The play could not have been run better. The ball swung to the top of the key. Kenny Smith dribbled once, picked up the ball and tossed an expert lob pass towards the basket.

A year ago, the cutter would have been Michael Jordan. Up, up, up he would have gone to grab the ball seemingly out of the ceiling. Then, in one motion, he would have slammed the ball through the hoop while everyone shook his head in wonder.

Not this time. The cutter was Warren Martin and as he went up for the ball, it hit off the heel of his hand, rolled down his arm, took one bounce and went out of bounds as several players dived for it.

Coach Dean Smith took the whistle out of his mouth, backed away a couple of steps as if escaping the scene of a crime, and nodded his head as if to say, "Okay guys, I know you are trying."

A few minutes later, Smith wasn't smiling. "There have been a lot of days so far this year where I've left practice feeling depressed," he said. "But there have also been two days where I've left thinking, 'We can be a good team.' But that's two days, only two."
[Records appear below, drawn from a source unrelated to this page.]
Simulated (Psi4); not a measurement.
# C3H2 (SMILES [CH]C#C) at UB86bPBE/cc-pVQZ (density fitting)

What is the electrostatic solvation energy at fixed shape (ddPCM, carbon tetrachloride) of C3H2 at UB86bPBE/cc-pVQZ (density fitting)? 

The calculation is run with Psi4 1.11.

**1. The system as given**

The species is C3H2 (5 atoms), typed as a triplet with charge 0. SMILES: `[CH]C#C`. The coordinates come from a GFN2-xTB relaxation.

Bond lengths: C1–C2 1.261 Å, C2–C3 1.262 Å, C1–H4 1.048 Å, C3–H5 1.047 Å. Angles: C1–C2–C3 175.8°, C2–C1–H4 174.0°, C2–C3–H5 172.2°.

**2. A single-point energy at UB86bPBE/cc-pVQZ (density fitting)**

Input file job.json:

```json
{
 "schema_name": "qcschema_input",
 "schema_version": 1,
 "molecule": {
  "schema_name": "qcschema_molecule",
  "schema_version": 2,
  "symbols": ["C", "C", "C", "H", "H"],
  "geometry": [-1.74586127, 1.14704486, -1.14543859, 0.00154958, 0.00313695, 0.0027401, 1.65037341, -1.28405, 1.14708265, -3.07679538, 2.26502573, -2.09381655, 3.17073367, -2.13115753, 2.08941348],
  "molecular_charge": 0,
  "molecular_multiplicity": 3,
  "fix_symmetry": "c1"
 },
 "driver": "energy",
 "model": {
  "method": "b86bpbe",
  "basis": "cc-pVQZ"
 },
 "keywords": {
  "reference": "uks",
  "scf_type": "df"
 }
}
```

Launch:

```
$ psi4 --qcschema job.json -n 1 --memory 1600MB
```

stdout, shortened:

One year ago, Smith told the players on his North Carolina basketball team they had a chance to be the greatest college team of all time if they worked hard.

"Obviously, I'm not going to say that to this group," he said. "That doesn't mean we can't be a very good team and it doesn't mean we can't accomplish our goals. But the talent and the experience is very different."

While his perennial critics will point out correctly that Smith finds reason for concern every fall, there is no question that the Tar Heels are closer to being mortal this year than at any time in the recent past.

Jordan -- the third pick in the NBA draft -- is gone. Sam Perkins -- a four-year starter, a two-time all-America and the fourth pick in the draft -- is gone. Matt Doherty -- a four-year starter and the second player in Atlantic Coast Conference history to get 1,000 points, 400 rebounds and 400 assists -- is gone.

Carolina's cupboard isn't bare, but certainly isn't stocked the way it has been the last four years. During that time, the Tar Heels won 117 games, an average of slightly more than 29 wins a season. They reached the NCAA final in 1981, won the championship in 1982, reached the final eight in 1983 and the round of 16 last season.

The early demise of that team, the one he thought could be the best ever, shocked Smith. "In the NCAAs, anything can happen because anyone can lose one game," he said. "It isn't like the NBA, where you have four of seven. But it shook me when that team lost. I just didn't expect it."

If you looked at the talent this year, you might pick the Tar Heels as low as fifth in the ACC. But the uniforms still say "North Carolina," and Smith still is coach. Because of that, a lot of people believe Carolina will win the conference title or come very close. It has been 18 years since Smith's team failed to finish first or second in the league.

"We still expect to be a very good team," said junior center Brad Daugherty, now Smith's most experienced player. "But we know that last year there were nights we got by and won just because of our talent. This year, if we just show up some nights we could get hammered. It makes you concentrate that much harder."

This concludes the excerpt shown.